A recent discovery in the Great Pyramid of Giza in Egypt could tell us more about the construction of the pyramid and the purpose of a gabled limestone structure in front of the corridor.
On Thursday, a team of scientists from the Scan Pyramids project by the Egyptian Tourism Ministry of Antiquities, using cosmic-ray muon radiography, a non-destructive technique ideal for investigating large-scale structures, discovered a hidden corridor nine meters long. It is located above the main entrance of Khufu’s Pyramid, one of the world’s largest archaeological monuments, and still holds many mysteries.
Since 2015, the team has been using non-invasive technology, including infrared thermography, 3D simulations, and cosmic ray imaging, to peer inside the structure to look at unexplored sections of the monument.
Cosmic-ray muon radiography involves tracking the levels of muons passing through the pyramid, followed by researchers using muon detectors placed across various points around the pyramid to retrieve images with an endoscope camera.

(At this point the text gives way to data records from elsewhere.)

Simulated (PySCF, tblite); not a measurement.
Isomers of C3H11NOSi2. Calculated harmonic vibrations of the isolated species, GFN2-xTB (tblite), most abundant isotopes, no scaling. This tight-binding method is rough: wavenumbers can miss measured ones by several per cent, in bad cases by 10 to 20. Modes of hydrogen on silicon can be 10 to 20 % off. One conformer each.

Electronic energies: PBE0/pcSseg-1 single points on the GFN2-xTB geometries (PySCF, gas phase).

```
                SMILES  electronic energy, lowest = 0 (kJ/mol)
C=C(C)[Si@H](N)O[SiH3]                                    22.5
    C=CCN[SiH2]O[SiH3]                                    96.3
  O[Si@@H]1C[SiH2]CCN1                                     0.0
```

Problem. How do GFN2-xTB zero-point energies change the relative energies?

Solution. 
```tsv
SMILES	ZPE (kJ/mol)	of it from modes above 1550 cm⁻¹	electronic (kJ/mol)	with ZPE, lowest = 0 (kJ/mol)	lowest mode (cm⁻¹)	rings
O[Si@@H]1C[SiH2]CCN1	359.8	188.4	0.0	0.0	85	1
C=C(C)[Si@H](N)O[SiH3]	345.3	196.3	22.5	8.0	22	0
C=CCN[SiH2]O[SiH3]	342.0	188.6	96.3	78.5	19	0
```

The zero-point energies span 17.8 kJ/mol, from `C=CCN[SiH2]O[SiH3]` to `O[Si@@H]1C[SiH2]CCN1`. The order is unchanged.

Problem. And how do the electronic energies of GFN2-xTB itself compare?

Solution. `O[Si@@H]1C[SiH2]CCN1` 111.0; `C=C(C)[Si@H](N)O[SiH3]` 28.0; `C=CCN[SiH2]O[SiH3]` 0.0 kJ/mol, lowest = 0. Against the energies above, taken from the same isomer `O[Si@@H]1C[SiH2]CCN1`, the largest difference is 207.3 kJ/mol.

Five years ago, the Scan Pyramids team reported several discoveries using cosmic-ray muons in the Great Pyramid of Giza. Among these discoveries, a corridor-shaped structure has been observed behind the so-called Chevron zone on the North face. A dedicated study of this structure was necessary to better understand its function in relation to Chevron’s enigmatic architectural role.
The Great Pyramid was built around 2560 BC during the reign of the pharaoh Khufu. The pyramid is the last of the ancient world’s seven wonders. Built to a height of 146 meters and now standing at 139 meters, it was the tallest manmade structure until the Eiffel Tower in Paris in 1889.